UniformGAN: generative adversarial networks in uniform probability spaces
Improving correlation by leveraging integral probability transform
More Info
expand_more
Abstract
Sharing data is becoming increasingly difficult, due to the regulatory constraints imposed by the General Data Protection Regulation (GDPR). Businesses are not allowed to share data which contains privacy sensitive information. Synthetic data generation has emerged as a solution to this problem. State of the art generative adversarial networks (GAN) can generate synthetic data which statistically resembles the original data, while changing privacy sensitive information so that it cannot be related back to a person.
However, the process of generating synthetic data is still a very time consuming process for data scientists.

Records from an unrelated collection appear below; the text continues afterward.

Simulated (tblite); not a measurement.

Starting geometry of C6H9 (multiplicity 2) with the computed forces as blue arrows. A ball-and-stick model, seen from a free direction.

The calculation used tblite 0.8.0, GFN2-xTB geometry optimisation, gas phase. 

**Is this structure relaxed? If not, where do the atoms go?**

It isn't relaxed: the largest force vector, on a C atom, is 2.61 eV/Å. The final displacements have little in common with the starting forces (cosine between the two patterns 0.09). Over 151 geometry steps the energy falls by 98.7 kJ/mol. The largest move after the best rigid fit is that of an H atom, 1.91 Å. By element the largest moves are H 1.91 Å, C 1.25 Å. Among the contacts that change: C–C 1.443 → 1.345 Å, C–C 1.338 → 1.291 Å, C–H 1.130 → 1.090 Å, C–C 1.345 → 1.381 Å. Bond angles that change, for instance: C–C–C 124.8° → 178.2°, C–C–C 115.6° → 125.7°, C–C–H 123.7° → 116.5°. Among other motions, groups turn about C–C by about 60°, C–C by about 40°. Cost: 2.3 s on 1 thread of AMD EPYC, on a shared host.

One of the challenges faced in synthetic data generation is aptly modeling the raw data; transforming it into numerical, and specifying the hyper-parameters such as which columns are categorical, mixed type, numerical or log distributed, is a non-trivial task. Another challenge is making estimations about the underlying distributions of the data and how these different distributions are correlated.
The proposed solution UniformGAN addresses these issues by adopting a transformer which can handle raw data and detect the data type and transforms it into a numerical equivalent. It uses the data type and estimated distribution to set the hyper-parameters for categorical columns, mixed columns, and log columns.
Furthermore, it estimates the underlying distributions of the data and leverages a statistical transformation in order for the machine learning model to easier learn the dependence structure of variables.
The evaluation with regard to machine learning utility, statistical similarity, and privacy preverabiliy has shown that UniformGAN improves accuracy with regard to decision tree classification utility, improving averaged machine learning utility by 2% compared to CTAB-GAN, and 19.21% compared to copulaGAN, while maintaining statistical similarity and privacy preservability compared to state of the art tabular data modeling techniques.